The Babylon Movement contested Iraq’s parliamentary elections in 2018 and 2021, winning two of the five seats designated for Christians on its first attempt and four on its second.

Rivals claimed that votes from Shia Muslims were diverted to help the Babylon Movement clinch the seats. Critics have similarly accused the 50th Brigade of recruiting largely from the Shia Muslim community while presenting itself as a local Christian militia. 

Months before the 2021 elections, the Chaldean Patriarchate announced that it had removed the word “Babylon” from its official title, which was previously the “Patriarchate of Babylon of the Chaldeans.” It said that the term had no historical basis.

Relations between the Church and the Babylon Movement deteriorated further in April this year when a court issued a summons for Sako to address accusations concerning a Church property lodged by a businessman linked to the group.

In an April 29 statement, al-Kildani accused Sako of “establishing parties, engaging in electoral battles, and jeopardizing the security and future of Christians in Iraq.”

In a May 8 interview with Kurdistan 24, a news station based in the region’s capital, Erbil, the cardinal criticized al-Kildani, saying that he was “self-aggrandizing and wants to become a leader.”

Sako also expressed frustration at the present distribution of parliamentary seats reserved for Christians.

“If the Iraqi government does not put an end [to this], we will sue him in international courts,” said the cardinal, referring to al-Kildani.

The interview prompted a barrage of social media attacks on the cardinal. Christians responded by gathering in Baghdad’s central Tahrir Square May 12 in a “solidarity demonstration.” 

Videos shared on social media showed that Sako’s supporters in the square included religious sisters holding Iraqi flags. 

Agenzia Fides reported that the gathering was “disrupted by the arrival of an organized group of people who came to shout offensive slogans against Patriarch Sako.”
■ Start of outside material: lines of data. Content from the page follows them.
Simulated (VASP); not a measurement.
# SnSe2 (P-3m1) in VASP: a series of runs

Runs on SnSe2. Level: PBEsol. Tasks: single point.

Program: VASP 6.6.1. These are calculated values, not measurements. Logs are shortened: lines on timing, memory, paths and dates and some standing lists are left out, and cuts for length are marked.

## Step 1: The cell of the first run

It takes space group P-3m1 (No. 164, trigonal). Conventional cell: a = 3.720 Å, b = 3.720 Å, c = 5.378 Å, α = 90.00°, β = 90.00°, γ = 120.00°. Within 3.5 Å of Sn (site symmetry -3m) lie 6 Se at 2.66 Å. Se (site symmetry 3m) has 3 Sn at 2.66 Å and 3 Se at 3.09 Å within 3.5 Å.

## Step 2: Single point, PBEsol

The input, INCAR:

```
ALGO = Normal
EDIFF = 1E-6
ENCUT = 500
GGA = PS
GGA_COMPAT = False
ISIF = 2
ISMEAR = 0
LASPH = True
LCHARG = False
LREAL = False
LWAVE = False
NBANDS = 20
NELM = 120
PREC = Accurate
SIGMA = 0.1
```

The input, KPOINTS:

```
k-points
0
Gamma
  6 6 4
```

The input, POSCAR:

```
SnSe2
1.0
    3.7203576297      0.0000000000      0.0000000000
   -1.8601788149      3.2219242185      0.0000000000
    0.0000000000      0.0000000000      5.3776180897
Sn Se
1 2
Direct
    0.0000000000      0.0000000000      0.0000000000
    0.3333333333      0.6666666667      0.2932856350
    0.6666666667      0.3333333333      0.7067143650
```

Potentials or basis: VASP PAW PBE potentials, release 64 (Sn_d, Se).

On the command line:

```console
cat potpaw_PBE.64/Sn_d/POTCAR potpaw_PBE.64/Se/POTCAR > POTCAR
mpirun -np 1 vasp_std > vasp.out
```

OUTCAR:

A video showed the cardinal’s supporters moving to one side of the square while another group carrying banners appearing to display crossed-out portraits of Sako stood behind a security cordon.

A group of European ambassadors and diplomats posted in Iraq visited Sako May 14 to express their solidarity after what they called “recent public attacks against his person.”

In a statement, they praised efforts by Sako and Archbishop Mitja Leskovar, the apostolic nuncio to Iraq, “to protect the rights of Christians on the soil that they inhabit for two millennia.”

But they lamented divisions among Iraqi Christians, whose numbers may have fallen to as low as 250,000 from around 1.5 million at the start of the 21st century.

They said that “the existing contrasts among Christians do not help their role in the Iraqi society” and expressed the hope “that problems be overcome and ever greater cooperation among the Churches be achieved.”

Iraqi President Abdul Latif Rashid defended his decision to rescind the decree concerning Sako at a July 17 meeting with Fr. Charles Lawanga Sona, the chargé d’affaires at the apostolic nunciature to Iraq.

“The president reviewed the reasons for withdrawing Republican Decree No. (147) of 2013, as he affirmed that withdrawing the republican decree would not prejudice the religious or legal status of Cardinal Louis Sako, as he was appointed by the Apostolic See as Patriarch of the Chaldean Church in Iraq and the world,” reported the Iraqi News Agency.

President Rashid said: “The withdrawal of the decree came to correct a constitutional situation, as the aforementioned decree was issued without a constitutional or legal basis, in addition to the request of heads of churches and other sects to issue similar republican decrees.”

He added: “Patriarch Louis Sako is respected and appreciated by the Presidency of the Republic as the patriarch of the Chaldean Church in Iraq and the world.”

Archbishop Bashar Warda, the Chaldean Archbishop of Erbil, told the Catholic charity Aid to the Church in Need that the president’s approach to revoking the decree was “flawed.”

“The President of the Republic could have convened a meeting with all the Church leaders to explain the history of these decrees and his decision to retract them,” he said.

“Instead, the matter was played out in the media, leading the Patriarch to interpret this action as punitive.”

Demonstrators took to the streets of Ankawa, a Christian-majority district of Erbil, July 13 in protest at the government’s treatment of Sako.

The Iraqi Christian Foundation, an advocacy group, suggested that Sako’s departure from Baghdad was historic.

Writing on its Twitter account July 16, it said: “[The] Chaldean Church has been based in central Iraq since 37 A.D. In 1259 A.D. it was forced to move north after Genghis Khan invaded Baghdad but it later returned.” 

“Now, due to targeting by the Government of Iraq, [the] Chaldean Patriarch is forced to leave Baghdad to go north. Iraq must stop their attacks.”

The Chaldean Catholic Church is said to be the largest Christian community in Iraq. Other notable Christian communities include the ancient Assyrian Church of the East and the Syriac Orthodox Church.

The majority of Iraqi Christians belong to the Eastern Aramaic-speaking Assyrian people, an indigenous ethnic group.

The advocacy group Open Doors ranked Iraq as the 18th-worst place in the world in which to be a Christian in its 2023 World Watch List. 

It said that all of the country’s diverse Christian communities “are seriously affected by intolerance, discrimination, and persecution from local leaders, government authorities, and Islamic extremist groups.”

Francis became the first pope to visit Iraq in March 2021.